LoopVectorization.jl
LoopVectorization.jl copied to clipboard
Cannot vectorize a loop with inner hidden loop (findfirst)
I have a simple algorithm that I want to vectorize. Works with @simd but for @avx throws an error that x is not defined.
function check_simd(regex_list, input)
input_len=length(input)
icon_indices = Vector{Int64}(undef, input_len)
@avx for j=1:input_len
icon_indices[j] = findfirst(x-> match(x, input[j]) !== nothing, regex_list)
end
return icon_indices
end
MWE here: https://gist.github.com/aminya/4b6e6db1147e63727cffc781633a8e0b
A few problems:
- [ ] No handling of anonymous functions (ie,
x -> match(x, input[j])). - [ ] No SIMD implementation of
findfirst, ormatch, especially for strings and regexes. - [ ] No SIMD string support.
I haven't seen ExprTools before, but it may be worth taking a look at more generally.
The simplest approach for handling anonymous functions is just moving the definition in front of the loops, and pretending it is any old opaque function. This will prevent many optimizations like unrolling and blocking, because opaque functions are assumed to be expensive enough so that it isn't worth it. Note that functions like log and sin are not opaque, but are already considered expensive enough to prevent these optimizations, making this sensible.
Alternatively, I could try and estimate their cost.
Currently, LoopVectorization does not recognize the loop-y nature of findfirst at all.
A great idea for an improvement would be recognizing these functions (like map and friends), parsing them as another nested loop. If I do this, it'll be worth interpreting anonymous functions as the body of that inner loop.
To keep you off the edge of your seat, I want to point out that SIMD implementations of match and SIMD string and regex support are unlikely to come any time soon.

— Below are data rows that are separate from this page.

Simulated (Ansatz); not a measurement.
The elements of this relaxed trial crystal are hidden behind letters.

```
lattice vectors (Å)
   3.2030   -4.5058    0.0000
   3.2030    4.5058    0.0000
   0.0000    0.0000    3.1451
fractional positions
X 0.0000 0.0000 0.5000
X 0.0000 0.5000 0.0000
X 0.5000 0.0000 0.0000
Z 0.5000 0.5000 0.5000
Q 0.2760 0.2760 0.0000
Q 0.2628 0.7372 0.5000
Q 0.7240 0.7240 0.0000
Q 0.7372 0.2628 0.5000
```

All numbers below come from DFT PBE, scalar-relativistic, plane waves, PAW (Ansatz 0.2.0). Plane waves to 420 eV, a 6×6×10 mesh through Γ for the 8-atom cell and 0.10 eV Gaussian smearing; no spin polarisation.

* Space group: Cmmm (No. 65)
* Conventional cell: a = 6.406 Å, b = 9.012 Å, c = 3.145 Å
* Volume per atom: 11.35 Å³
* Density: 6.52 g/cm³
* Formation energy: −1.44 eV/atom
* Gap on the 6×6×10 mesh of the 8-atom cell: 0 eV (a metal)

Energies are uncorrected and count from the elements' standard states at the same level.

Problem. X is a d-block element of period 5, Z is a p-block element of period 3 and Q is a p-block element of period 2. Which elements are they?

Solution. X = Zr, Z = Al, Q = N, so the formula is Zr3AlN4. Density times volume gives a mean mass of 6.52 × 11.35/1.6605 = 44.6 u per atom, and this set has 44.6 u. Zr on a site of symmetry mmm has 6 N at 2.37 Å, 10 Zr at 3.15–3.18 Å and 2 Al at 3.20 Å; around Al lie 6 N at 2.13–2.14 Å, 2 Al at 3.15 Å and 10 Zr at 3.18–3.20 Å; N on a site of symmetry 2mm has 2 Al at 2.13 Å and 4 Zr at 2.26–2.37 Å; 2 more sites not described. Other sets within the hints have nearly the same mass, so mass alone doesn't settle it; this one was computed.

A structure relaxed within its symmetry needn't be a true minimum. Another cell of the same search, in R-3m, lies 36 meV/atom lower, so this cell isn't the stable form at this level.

I get the same problem with the following function
function rpca_ga_1(Xnorms,U::AbstractMatrix{T},w; tol=1e-7, iters=1000, verbose=false) where {T}
d,N = size(U)
q = randn(d)
q ./= norm(q)
qold = copy(q)
for i = 1:iters
@avx for n = eachindex(Xnorms)
w[n] = sign(U[:,n]'q)*Xnorms[n]
end
μᵢ = μ!(q,w,U)
q .= μᵢ./norm(μᵢ)
dq = sqrt(sum(((x,y),)->abs2(x-y), zip(q,qold)))
verbose && @info "Change at iteration $i: $dq"
if dq < tol
verbose && @info "Converged after $i iterations"
break
end
qold .= q
i == iters && @warn "Reached maximum number of iterations"
end
q
end